Frank Kelly's six best moments as Father Jack
Six highlights from Frank Kelly's career-defining role as alcoholic misanthrope Father Jack

Frank Kelly, the actor who played Father Jack in Father Ted, has died aged 77.
Kelly had a 60-year career in comedy and soap acting, but it was his role as the curmudgeonly alcoholic Father Jack Hackett that made him a household name.

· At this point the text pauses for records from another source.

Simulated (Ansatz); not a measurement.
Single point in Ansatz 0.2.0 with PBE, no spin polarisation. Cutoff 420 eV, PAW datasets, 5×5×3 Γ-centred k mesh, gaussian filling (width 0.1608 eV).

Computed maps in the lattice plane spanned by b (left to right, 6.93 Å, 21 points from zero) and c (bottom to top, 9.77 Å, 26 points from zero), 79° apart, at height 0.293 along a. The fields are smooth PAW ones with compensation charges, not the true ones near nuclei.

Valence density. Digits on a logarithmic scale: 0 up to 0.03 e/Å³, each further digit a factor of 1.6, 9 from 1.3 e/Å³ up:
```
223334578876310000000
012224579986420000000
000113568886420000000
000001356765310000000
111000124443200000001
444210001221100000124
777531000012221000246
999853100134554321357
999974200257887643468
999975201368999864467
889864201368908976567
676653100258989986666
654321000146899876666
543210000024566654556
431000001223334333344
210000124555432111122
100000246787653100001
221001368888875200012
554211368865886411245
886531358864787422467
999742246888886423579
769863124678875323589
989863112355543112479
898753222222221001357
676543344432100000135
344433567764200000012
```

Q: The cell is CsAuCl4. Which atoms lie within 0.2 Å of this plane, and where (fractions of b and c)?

He played opposite the eponymous Ted (Dermot Morgan), who filled a relatively straight role as the put-upon parish priest banished to Craggy Island for an unspecified financial misdemeanour.
There, Ted was forced to share a house with the hapless Father Dougal, the tea-obsessed Mrs Doyle and Kelly's misanthropic tour de force Father Jack, who was almost always incomprehensibly drunk.
The show's writers put it best: "Father Jack has not been sober since 1936. His vocabulary consists of three words, only two of them printable."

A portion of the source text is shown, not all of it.